Tomas Skrivan (Oct 27 2021 at 09:04):

@Gabriel Ebner In my real code, I have a definition of vector space and so on. Here I'm just posting stripped down version of it to demonstrate my problem.

Concerning the test2, it is very subtle. Consider function f : V -> V -> R that is bilinear, e.g. inner product. There are kind of two ways you can ask about linearity in the first argument, either you fix the second argument as y and ask if fun x => f x y is linear? Or you can ask if f is linear as a function from vector space V to vector space V -> R.
This distinction is not very interesting for linearity but this is very crucial and subtle in variational calculus when dealing with differentiability.

See my other earlier post, for more tests I want to get working:
Tomas Skrivan said:

Here is my attempt at the Coe + CoeT trick. In this case, I have IsLin and IsLin₂ := ∀ a, IsLin (f a).

For some unimportant reasons I have IsSmooth here instead of IsLin but it is the same thing.

Now I can automatically do the examples above, but the problem just gets pushed down and ptest2, ptest3 and ptest4 get stuck in an infinite loop.
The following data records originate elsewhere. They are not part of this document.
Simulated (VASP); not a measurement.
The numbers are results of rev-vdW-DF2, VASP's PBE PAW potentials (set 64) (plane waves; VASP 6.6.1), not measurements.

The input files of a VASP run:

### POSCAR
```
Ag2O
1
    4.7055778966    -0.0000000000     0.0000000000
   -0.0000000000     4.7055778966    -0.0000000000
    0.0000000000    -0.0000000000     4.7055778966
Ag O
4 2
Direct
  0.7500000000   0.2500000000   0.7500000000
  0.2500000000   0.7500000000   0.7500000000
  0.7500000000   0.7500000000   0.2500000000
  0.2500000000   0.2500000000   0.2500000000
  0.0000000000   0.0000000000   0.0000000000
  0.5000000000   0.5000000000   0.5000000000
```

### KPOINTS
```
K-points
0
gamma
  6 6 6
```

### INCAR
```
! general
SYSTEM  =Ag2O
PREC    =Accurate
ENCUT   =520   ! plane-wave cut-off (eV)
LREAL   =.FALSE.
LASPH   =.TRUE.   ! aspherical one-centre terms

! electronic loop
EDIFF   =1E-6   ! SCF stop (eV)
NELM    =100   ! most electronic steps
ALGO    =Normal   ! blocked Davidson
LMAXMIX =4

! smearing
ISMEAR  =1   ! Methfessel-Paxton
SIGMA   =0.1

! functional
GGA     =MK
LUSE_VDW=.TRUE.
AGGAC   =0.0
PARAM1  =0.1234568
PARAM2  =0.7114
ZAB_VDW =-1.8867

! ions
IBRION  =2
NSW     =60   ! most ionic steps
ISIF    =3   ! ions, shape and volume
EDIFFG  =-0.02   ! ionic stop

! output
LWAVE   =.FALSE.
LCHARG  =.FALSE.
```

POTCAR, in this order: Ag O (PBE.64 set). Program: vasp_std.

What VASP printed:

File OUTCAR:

def is_smooth {α β} (f : α → β) : Prop := sorry

class IsSmooth {α β} (f : α → β) : Prop where
  (proof : is_smooth f)

class IsSmooth₂ {α β γ} (f : α → β → γ) : Prop where
  (proof : ∀ a, is_smooth (f a))

instance to_smooth₂ (f : α → β → γ) [inst : ∀ a, IsSmooth (f a)] : IsSmooth₂ f := ⟨λ a => (inst a).proof⟩

instance swap (f : α → β → γ) [IsSmooth₂ f] : IsSmooth (λ b a => f a b) := sorry
instance parm (f : α → β → γ) [IsSmooth f] (b : β) : IsSmooth (λ a => f a b) := sorry
instance comp (f : β → γ) (g : α → β) [IsSmooth f] [IsSmooth g] : IsSmooth (f ∘ g) := sorry
instance comp₂ (f : β → δ → γ) (g : α → β) [IsSmooth f] [IsSmooth g] : IsSmooth₂ (λ d a => f (g a) d) := sorry

theorem test1 (f : β → δ → γ) [IsSmooth f] (g : α → β) [IsSmooth g] (d : δ) : IsSmooth (λ a => f (g a) d) := by infer_instance
theorem test2 (f : β → δ → γ) [IsSmooth f] (g : α → β) [IsSmooth g] : IsSmooth (λ a d => f (g a) d) := by infer_instance
theorem test3 (f : δ → β → γ) [∀ d, IsSmooth (f d)] (g : α → β) [IsSmooth g] : IsSmooth (λ a d => (f d (g a))) := by infer_instance

theorem stest1 (f : α → β → γ) [∀ a, IsSmooth (f a)] : IsSmooth (λ b a => f a b) := by infer_instance
theorem stest2 (f : α → β → γ → δ) [∀ a b, IsSmooth (f a b)] : IsSmooth (λ c b a => f a b c) := by infer_instance
theorem stest3 (f : α → β → γ → δ) [∀ a b, IsSmooth (f a b)] : IsSmooth (λ c a b => f a b c) := by infer_instance
theorem stest4 (f : α → β → γ → δ → ε) [∀ a b c, IsSmooth (f a b c)] : IsSmooth (λ d a b c => f a b c d) := by infer_instance

theorem ptest1 (f : α → β → γ) [IsSmooth f] (b : β) : IsSmooth (λ a => f a b) := by infer_instance
theorem ptest2 (f : α → β → γ → δ) [IsSmooth f] (b : β) (c : γ) : IsSmooth (λ a => f a b c) := by infer_instance  --- (deterministic) timeout at 'typeclass'
theorem ptest3 (f : α → β → γ → δ) [IsSmooth f] (b : β) : IsSmooth (λ a c => f a b c) := by infer_instance  --- (deterministic) timeout at 'typeclass'
theorem ptest4 (f : α → β → γ → δ) [IsSmooth f] (c : γ) : IsSmooth (λ a b => f a b c) := by infer_instance  --- (deterministic) timeout at 'typeclass'

Gabriel Ebner (Oct 27 2021 at 09:25):

I still find this hard to parse. Some general advice:

Avoid instances like swap, they're not going to help you.
Compositionality instances like comp seem to work surprisingly well in Lean 4. Try to write more of them, and as general as possible. Instances like this: IsSmooth f → IsSmooth g → IsSmooth h → IsSmooth λ x => f (g x) (h x) or IsSmooth f → IsSmooth g → IsSmooth h → IsSmooth λ x y => f (g x y) (h x y).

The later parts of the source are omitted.